Suggestions that the state pension age could be increased to 80 have been condemned as “an affront to hard-working citizens”. However, there have been calls for an “honest national conversation” about the growing cost of the state pension and the impact on younger taxpayers.
Work and Pensions Secretary Liz Kendall has launched a review of the state pension age, which is currently 66 and due to rise to 67 by 2028, before reaching 68 by 2046. One expert has suggested people could be forced to wait until they are 80 before becoming eligible for the pension, currently a maximum of £230.25 a week.
Jack Carmichael, of consultants Barnett Waddingham, said costs could soar if life expectancy rose faster than expected in areas where it is currently low.
He said: “Keeping the cost at a similar proportion of GDP would then require a massive increase in the state pension age, potentially up to the dizzying heights of 80.”
Pensions expert Ros Altmann, a former pensions minister, said: “The predictions of rising state pension age get increasingly outlandish with every new report.
“The latest warnings that people may not get a penny of state pension before age 80 is an affront to hard-working citizens who find themselves in poorer health in later life, especially after decades of National Insurance contributions or a heavy manual labour career.”
She said more than half the UK population was in poor health in their 60s, with those on lower incomes most likely to be affected.
The Government’s review will look at whether the state pension age should be set so that people spend just under a third of their adult life in retirement. No decisions have been made, the Department for Work and Pensions said.
Treasury watchdog the Office for Budget Responsibility (OBR) has predicted that the cost of the state pension will reach 7.7% of GDP by 2073-74, or around £200billion in today’s terms – up from 5% GDP or £138billion today.
The cost has grown steadily over the past eight decades, thanks largely to rising life expectancy and a low birth rate, which means the number of elderly people has risen faster than the number in work.
Costs have also increased partly because of the “triple lock” policy, under which state pension payments go up every year by the highest of inflation, average earnings or 2.5%, which the Express has campaigned to keep.
The OBR warned in a report last month that pensions are “a major contributing factor to the conclusion in each of the long-term projections we have produced over the past 15 years that, if current policy settings were to be maintained over the long run, debt would be on an unsustainable path”.
Reform UK deputy leader Richard Tice MP said his party would set out proposals for pensioners soon. He said: “We will be talking about pensions over the coming months. Given the state of the economy, the public finances and an ageing population, a grown-up and honest national conversation is clearly needed.”
Conservative leader Kemi Badenoch has said her party will retain the triple lock but said the Tories were looking at introducing more means-testing for benefits received by older people.
Think tank the Institute for Fiscal Studies warned that increasing the state pension age would hurt people on lower incomes, because they were likely to have a lower life expectancy.
Senior researcher Heidi Karjalainen said: “The state pension age is due to rise to 67 between 2026 and 2028. A key question for the upcoming independent review is whether to bring forward the next increase to 68, currently scheduled for 2044–46.

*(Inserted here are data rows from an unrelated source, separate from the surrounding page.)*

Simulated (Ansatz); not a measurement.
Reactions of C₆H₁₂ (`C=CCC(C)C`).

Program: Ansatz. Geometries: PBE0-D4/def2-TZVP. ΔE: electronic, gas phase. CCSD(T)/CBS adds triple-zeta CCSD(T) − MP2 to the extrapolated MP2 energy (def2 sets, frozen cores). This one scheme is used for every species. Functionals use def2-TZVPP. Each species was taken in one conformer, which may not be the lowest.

“The 2017 independent review recommended moving this to 2037–39 – a proposal the Government accepted but never legislated.
“Setting the pension age is a political judgement that must weigh up fiscal sustainability against the impact on different groups. While increasing the pension age is a rational response to rising life expectancy, it will affect some people more than others.
“At the same time, the triple lock also increases the cost of the system, and does so in unpredictable ways. Our research shows that raising the pension age while retaining the triple lock hits poorer people hardest – they typically have lower life expectancy and therefore lose more from having to wait an extra year for their state pension, while gaining less from a more generous pension in old age that the triple lock might deliver.
“To address these fairness issues, we’ve proposed additional means-tested support for those just below the state pension age. Such measures could help protect the most vulnerable groups, as well as maintain political and public support for any future pension age increases.”
Former Conservative leader Lord Hague suggested this week that young people in work were increasingly forced to pay for the pensions and healthcare of older people, and should have lower tax rates to ensure the burden was shared fairly.
He said: “The case for differential taxation – lower tax rates for young people – to reduce those burdens will become much stronger.”
Dr Priya Khambhaita, head of policy research at the Pensions Policy Institute (PPI), said: “This is absolutely the most opportune moment to review the state pension age. PPI’s recent UK Pensions Framework 2025 report highlights the need for urgent action on pension adequacy and fairness.
“Progress in these areas has stalled, and the state pension is a key tenet of retirement income. Any adjustments made could be used to enhance progress against these goals.
“A system-wide approach that considers how the state pension interacts with private savings is imperative. To ensure the state pension remains sustainable in the long term, changes could be required.
“The current review process must carefully consider not only the eligibility age, but how the state pension functions within the broader system for individuals with varying work histories, disabilities or health conditions, and across different income levels.”